People trafficking increases in contexts of armed conflict and when sexual exploitation is the main objective

Global report on trafficking in persons 2018Last December the 2018 global report on people trafficking 2018 was published, elaborated by the United Nations Office on Drugs and Crime (UNODC). The report analyses the dynamics of people trafficking and its evolution over recent years, and emphasises the relationship between people trafficking and armed conflicts. It is in the context of armed conflicts where this practice is accentuated especially by armed groups that partake in the conflict with the aim of financing armed activity, but also by organised crime groups and individuals.

The study is divided into two blocks: in the first, a general vision is offered of what people trafficking actually is, the main practices, the flows, the profile of the victims and the global dynamics; and in the second, there is detailed information in accordance with regions. The report can be summarised with the following main conclusions:

The ability to detect and inform of the number of victims has increased in most countries, as has the number of convictions. This change is particularly due to the fact that over recent years trafficking-related legislation has been modified, efforts have increased to detect this type of crime, as has cooperation with other countries, and more resources have been assigned to the protection of victims and the most vulnerable groups. While in 2009, only 26 countries had an institution responsible for collecting information regarding people trafficking cases, in 2018 this number increased to 65. An accurate collection of data is vital when designing an appropriate strategy to combat this type of crime.
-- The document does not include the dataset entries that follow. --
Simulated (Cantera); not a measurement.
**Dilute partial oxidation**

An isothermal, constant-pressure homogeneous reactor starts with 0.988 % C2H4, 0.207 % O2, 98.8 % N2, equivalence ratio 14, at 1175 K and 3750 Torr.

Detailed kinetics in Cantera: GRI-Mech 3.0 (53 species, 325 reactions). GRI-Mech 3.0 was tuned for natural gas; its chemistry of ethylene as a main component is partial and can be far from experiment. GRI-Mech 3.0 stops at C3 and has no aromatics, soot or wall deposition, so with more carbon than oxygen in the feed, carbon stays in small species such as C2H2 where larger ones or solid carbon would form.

On the other hand, there are still territories where traffickers enjoy a high level of impunity. Especially in Asia and Africa there are countries where the mechanisms for collecting data are not correctly implanted and where the number of cases of people trafficking presented is relatively low. However, in other regions with better information gathering mechanisms they do detect cases of trafficking of people from other regions, which indicates that numbers are not real.

Regarding the geographic scope of people trafficking, the yearly report stresses that in less developed countries most cases of people trafficking that are detected are of a national nature: the victims are citizens of the same country. In countries in Western Europe and the Middle East, on the other hand, the victims come from distant regions, while the percentage of national victims from the same country is of little significance.

Adult women are the main victims of people trafficking. 49% of all victims are women, followed by 23% girls, a number that is on the rise. Men are victims in 21% of cases and boys in 7%. This trend, however, is not uniform as it varies in accordance with the region. In America and in the Caribbean, girls are the main victims, while in central Asia, the percentage of underage victims is very low and men and women, with a similar percentage, are the victims.

The variation of gender and age is particularly related to the objective of the trafficking. At a global level, sexual exploitation continues to be the main aim of people trafficking, followed by forced labour. Other forms of exploitation detected in some regions, although to a lesser extent, are: forced marriage in some countries in south east Asia, illegal adoption in central and South America, extracting organs in North Africa and in central and eastern Europe and child trafficking to be exploited for the purpose of begging or the production of pornography.

Finally, as stressed previously, the study stresses the incidence of armed conflict in people trafficking. The lack of resources to combat crime, the fragility of the state of law and people’s despair at not having access to basic resources provides the optimum context for traffickers to carry out their activities. In conflict zones, in many cases armed groups engage in people trafficking for economic reasons, to finance their activities. People trafficking not only increases in the areas where the conflict is taking place, but also in neighbouring countries, especially in refugee camps.

People trafficking is one of the most thriving criminal activities on an International scale, and is one of the most profitable. It is for this reason that combating this type of trafficking is an important challenge to global security. Despite the progress made in recent years, there remains a lot of work to do, particularly in certain areas of Africa and Asia.